Skip to content

Latest commit

 

History

History
182 lines (123 loc) · 6.92 KB

RAC-implementation.md

File metadata and controls

182 lines (123 loc) · 6.92 KB

Infinispan Reliable Asynchronous Clustering

Original Document: RAC: Reliable Asynchronous Clustering Implementation: Pedro Ruivo, 2019

Changes from the original design

  • The Updaters are the owners of the key and the primary-owner is responsible to send the updates to the remote site.

  • The Conflict Resolution was re-done, and it uses versioning (vector-clock) to detect conflicts and duplicates. It will be described later in this document.

Overview

This section describes a short overview of the algorithm.

When a key is updated (doesn't matter if it is a transaction or not), all the owners keeps track the key by storing it in a queue. Periodically, the primary-owner iterates over all keys queued and sends its value to the remote site. To fetch the values, it peeks the DataContainer and CacheWriter. If the value isn't found, it sends a remove request to the remote site, otherwise an update request with the key and its value.

After a successful replication (and ack is sent back from the remote site), the primary-owner sends a cleanup request to the backup-owners. They drop the key from the queue.

Note that, the lock for the key isn't acquired during this process.

Conflict Resolution

The conflict happens when two or more sites update the same key concurrently. It uses vector-clocks to detect such scenarios and perform the conflict resolution to decide which update stays and which update is discarded.

The vector clock has the following structure:

{
  site-1: [topology, version]
  site-2: [topology, version]
  ...
}

The site-1 and site-2 are the site's names as configured in RELAY2.

The topology is a number associated to the topology changes for that site. When a node joins/leaves/crashes, the topology increases and the version resets to 0.

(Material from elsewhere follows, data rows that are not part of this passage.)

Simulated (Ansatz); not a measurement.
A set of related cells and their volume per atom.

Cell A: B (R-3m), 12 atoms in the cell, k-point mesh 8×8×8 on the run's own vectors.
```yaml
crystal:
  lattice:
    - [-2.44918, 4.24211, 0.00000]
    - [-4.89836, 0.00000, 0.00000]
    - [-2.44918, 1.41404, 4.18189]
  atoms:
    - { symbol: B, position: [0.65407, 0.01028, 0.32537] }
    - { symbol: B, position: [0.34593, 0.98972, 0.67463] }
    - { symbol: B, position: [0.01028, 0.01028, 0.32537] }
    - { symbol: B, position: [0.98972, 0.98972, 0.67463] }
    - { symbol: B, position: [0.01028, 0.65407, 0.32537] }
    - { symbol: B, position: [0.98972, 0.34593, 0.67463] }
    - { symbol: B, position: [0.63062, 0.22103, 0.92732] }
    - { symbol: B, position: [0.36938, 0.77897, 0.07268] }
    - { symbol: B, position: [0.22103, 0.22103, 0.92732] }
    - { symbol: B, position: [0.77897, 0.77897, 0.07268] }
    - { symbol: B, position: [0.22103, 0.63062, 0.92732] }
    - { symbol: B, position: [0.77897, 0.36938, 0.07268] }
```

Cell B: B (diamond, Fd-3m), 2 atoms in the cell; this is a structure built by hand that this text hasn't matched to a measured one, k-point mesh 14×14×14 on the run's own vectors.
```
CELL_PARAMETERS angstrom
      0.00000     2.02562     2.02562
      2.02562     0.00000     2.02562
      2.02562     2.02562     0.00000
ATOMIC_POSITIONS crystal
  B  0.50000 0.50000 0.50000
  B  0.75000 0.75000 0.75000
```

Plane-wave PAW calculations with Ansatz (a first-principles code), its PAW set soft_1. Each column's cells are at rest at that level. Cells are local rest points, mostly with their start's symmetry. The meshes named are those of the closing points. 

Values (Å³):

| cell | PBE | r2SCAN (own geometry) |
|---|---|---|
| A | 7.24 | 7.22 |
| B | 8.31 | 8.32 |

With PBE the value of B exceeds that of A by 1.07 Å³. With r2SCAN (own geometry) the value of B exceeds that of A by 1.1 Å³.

The version is a number that increments on each update for a segment. To improve the concurrency and reduce the memory footprint, the version is associated to a segment, instead of having one per key.

Note: The clear operation is destructive, and it doesn't generate any new version neither checks for conflicts!

Version comparator

To define the order for a [topology, version] pair, it compares the elements. The topology is compared first and, if p1.topology < p2.topology, than pair p1 is less than pair p2. If the topology is the same, then version with the same logic as above to determine the ordering. Examples:

[1,10] is less than [2,0]
[1,11] is higher than [1,10]

Finally, to compare vector-clocks, it compares the pairs for each site. If for all sites, the pair is lower, then the vector-clock is less than the other. On other hand, if for some sites the pairs are less and for other the pair is higher, then we have a conflict. Example:

.vector-clock 1

{
  "LON": [1,1]
  "NYC": [0,0]
}

.vector-clock 2

{
  "LON": [0,0]
  "NYC": [1,1]
}

Resolving conflicts

The current conflict resolution algorithm uses the site names to resolve the conflict. It uses the lexicographic order to determine which update wins. In the example above, the update from site LON will be applied, and the update from site NYC will be discarded.

The future plan includes a SPI so users can do their own conflict resolution. See ISPN-11802.

Tombstones

When a key is removed, it stores a tombstone with the vector-clock corresponding to that update operation. The primary-owner sends the tombstone to the remote site, together with the remove request, in order the remote site to perform a correct conflict resolution.

Implementation details

Classes

IracManager

It is responsible to keep track the keys updated and to send them to the remote site.

IracVersionGenerator

It is responsible to generate the vector-clock and to store the tombstones.

*BackupInterceptor

It intercepts the WriteCommand and notified the IracManager with the keys modified by them.

*IracLocalInterceptor

It intercepts the local updates, and it does the following:

  • In the primary-owner generates a new vector-clock and stores it in the WriteCommand for the backup-owners.
  • In the backup-owners just fetches the vector-clock from the WriteCommand and store it.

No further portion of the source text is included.